Still, it's fear of the consequences that keeps us from making mistakes

Nov 2, 2009 08:41 GMT  ·  By

You know a survival-horror game has some serious potential when it starts making the staff slightly insane. Threading on the edge of paranoia, one of the developers of Alan Wake discussed the possibility of cutting out the game's end for all pre-releases. Talking to G4TV, the developer shared his thoughts on the secretive attitude regarding the game during a Tokyo Game Show hotel showcasing of the demo. Spoilers are what developers want to prevent by denying full coverage of the title by the press.
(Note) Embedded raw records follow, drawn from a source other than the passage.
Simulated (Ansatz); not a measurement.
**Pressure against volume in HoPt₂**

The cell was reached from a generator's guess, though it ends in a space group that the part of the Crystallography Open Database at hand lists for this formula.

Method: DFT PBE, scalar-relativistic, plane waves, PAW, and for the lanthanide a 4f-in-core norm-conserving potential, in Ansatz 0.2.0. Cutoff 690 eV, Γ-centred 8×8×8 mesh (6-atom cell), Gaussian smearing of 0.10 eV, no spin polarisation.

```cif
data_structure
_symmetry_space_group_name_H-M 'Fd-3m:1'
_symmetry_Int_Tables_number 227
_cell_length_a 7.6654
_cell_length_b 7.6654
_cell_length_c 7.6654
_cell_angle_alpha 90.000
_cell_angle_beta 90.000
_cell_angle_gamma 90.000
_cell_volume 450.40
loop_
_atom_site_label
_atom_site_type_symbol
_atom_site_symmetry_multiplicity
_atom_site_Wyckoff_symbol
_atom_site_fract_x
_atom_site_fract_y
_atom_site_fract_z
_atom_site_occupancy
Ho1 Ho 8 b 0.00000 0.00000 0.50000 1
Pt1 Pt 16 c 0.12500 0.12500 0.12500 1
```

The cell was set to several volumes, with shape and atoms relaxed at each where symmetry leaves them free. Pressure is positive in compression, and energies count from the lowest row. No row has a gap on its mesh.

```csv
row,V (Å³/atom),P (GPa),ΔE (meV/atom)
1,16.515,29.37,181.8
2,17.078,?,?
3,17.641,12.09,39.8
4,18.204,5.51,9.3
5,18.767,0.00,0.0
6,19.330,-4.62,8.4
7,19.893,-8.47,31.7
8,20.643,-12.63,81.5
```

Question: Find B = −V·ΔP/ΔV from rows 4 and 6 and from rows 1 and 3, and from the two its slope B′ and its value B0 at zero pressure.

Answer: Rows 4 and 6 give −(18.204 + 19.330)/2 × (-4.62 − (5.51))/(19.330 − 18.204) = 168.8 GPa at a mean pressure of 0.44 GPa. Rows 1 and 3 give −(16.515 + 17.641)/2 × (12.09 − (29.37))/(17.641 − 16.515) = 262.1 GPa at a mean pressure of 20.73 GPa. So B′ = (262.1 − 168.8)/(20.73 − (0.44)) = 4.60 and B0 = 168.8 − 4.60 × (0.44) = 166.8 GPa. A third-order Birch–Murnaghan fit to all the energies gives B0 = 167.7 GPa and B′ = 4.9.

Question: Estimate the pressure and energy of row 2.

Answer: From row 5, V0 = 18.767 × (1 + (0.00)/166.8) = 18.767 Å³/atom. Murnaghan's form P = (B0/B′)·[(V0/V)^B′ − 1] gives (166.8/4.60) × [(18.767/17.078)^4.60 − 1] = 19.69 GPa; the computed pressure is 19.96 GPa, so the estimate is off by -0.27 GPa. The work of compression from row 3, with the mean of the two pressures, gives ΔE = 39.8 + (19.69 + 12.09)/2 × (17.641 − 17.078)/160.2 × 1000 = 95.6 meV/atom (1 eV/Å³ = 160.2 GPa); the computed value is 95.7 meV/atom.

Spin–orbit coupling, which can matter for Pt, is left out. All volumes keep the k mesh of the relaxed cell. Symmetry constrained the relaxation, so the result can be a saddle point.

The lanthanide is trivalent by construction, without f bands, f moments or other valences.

Remedy Entertainment Managing Director Matias Myllyrinne gave an exact description of the developer's intentions. "I think we're going to be insanely careful about how much of the story we reveal."We'll clearly discuss with some of our friends at Microsoft whether we even give the ending of the game for anybody's preview. I'd like to hold it back, [I] don't want anybody to spoil it for the audience. That's just my personal feeling."

Whether or not Microsoft will be receptive to the idea remains to be seen, but most likely it'll seriously frown on it. As a publisher, its main concern is the sales and giving an unended game for previews would definitely hurt its score, and that would hurt the sales.

Spoilers are a common practice on the Internet, where rumors fly around without a control tower. It's no doubt that, as soon as a full version of the game would leave the developer's building, the entire story would be out for grabs on the entire net. If anything, we can just look at the "workprint" of X Men: Origins that appeared on the net a full month before the film was in theaters.

This wasn't even a pre-release sent out by the producers and leaked by the press, the net version was an unfinished "I can see the wires" version, with incomplete visual effects. The movie got jacked somewhere in the internal process of development and it was spoiled in its entirety, not just as far as its ending was concerned. If it truly believes that the story is what drives its game, then yes, Remedy has good reasons to fear the dreaded spoilers.